Pick Me Up: Contemporary Graphic Arts Fair
Somerset House, London WC1
24 April to 5 May 2014
Review of Music x The Graphic Arts panel discussion at Pick Me Up 2012
23 March 2012
Over the years at Pick Me Up, the importance of getting visitors involved in workshops and events has become more and more central to the whole project. By Pick Me Up 2010, Somerset House Curator, Sarah Mann, had responsibility for programming the vast and varied offering, from academic conference to kid’s weekend. She invited me to co-organise and chair a panel discussion examining the role of Illustration and Graphic Design in the music industry, tackling such issues as how the packaging and branding of music and bands has changed as digital delivery rocks the edifice of corporate control and a DIY spirit emerges. The speakers brought a range of expertise to the discussion, drawing on their experience working with music, from the late-1970s to now. The review below first appeared on Eye Blog.

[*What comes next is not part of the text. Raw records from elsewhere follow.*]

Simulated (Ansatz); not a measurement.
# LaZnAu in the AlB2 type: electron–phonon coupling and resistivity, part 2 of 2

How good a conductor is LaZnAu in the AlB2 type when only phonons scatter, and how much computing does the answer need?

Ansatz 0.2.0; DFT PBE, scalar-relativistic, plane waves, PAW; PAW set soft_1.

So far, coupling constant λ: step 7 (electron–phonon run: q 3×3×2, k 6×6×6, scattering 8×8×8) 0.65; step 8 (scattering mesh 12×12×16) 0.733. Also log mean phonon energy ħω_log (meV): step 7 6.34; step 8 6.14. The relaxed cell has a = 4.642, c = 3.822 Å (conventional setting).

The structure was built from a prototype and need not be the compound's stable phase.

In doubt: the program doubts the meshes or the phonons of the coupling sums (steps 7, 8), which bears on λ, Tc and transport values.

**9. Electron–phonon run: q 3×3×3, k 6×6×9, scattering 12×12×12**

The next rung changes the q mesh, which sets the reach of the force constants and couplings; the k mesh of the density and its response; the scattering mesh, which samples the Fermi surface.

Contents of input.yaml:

Wednesday 7:48am, 28 March 2012
Pop panel
Originally published on Eye Blog
Music design session at Pick Me Up with Malcolm Garrett & Kate Moross
On Friday night, as part of a “packed programme” of events, talks and workshops at Pick Me Up (the graphic arts fair at London’s Somerset House, now in its third year), I chaired a “Music x The Graphic Arts” panel discussion. Since the digital revolution of the 1980s, the music industry has undergone radical changes in formats, distribution, style and substance.
The panel: designer Malcolm Garrett (Buzzcocks, Duran Duran); critic (and Varoom editor) John O’Reilly; the prolific Kate Moross; and Tom Oldham (label boss at No Pain in Pop and Berserker, an online music/comics magazine).
Malcolm kicked off with his schoolboy Hawkwind obsession, which led him to Barney Bubbles. Highlighting the polarised nature of Britain’s tribal counter-cultures in the 1960s and 70s (naming IT and Oz magazines as “the birth of blogging”), he suggested that with Punk, “it all changed”. Later, in the 1980s, the zeitgeist was celebratory; the music industry sold lifestyles, with video and “merch” paramount, and the first sponsored tour was by Duran Duran, brought to you by Coca-Cola.
Malcolm and his cohorts can claim a string of firsts [but see comments below for clarification]: the first TV ad for an album (Duran Duran), the first pop webcast (Spice Girls), the first CD-ROM album (Peter Gabriel). Now it’s all about crossover. He cites the giant trade-show-festival, SXSW, as barrier breaking; interactivity is all. “I’d like to link the counter-culture of late-60s to the digital counter cultures of today.”
John O’Reilly (who had an previous career as a music journalist) stated, “Music is an early warning system for culture, society and commerce”. What starts out in the nerdy, rarefied world of fans — file sharing, re-making bands in their own images (the gig poster phenomenon), launching micro-labels, breaking new acts online — has repercussions for the mainstream not too far down the road. John showcased image-makers creating “fantasy worlds”, via obsessively contrived (in a good way) visual languages. Julian House’s Ghost Box label approximates the British Modernism of Penguin Books, but his world is both a good joke and a dark place. Australian illustrator Dan McPharlin uses sleeve design to explore a “space opera” future, “quoting” Roger Dean’s Yes albums of the 1970s. His intricate paper models of analogue recording equipment reveal an attempt to “own” a long-gone world.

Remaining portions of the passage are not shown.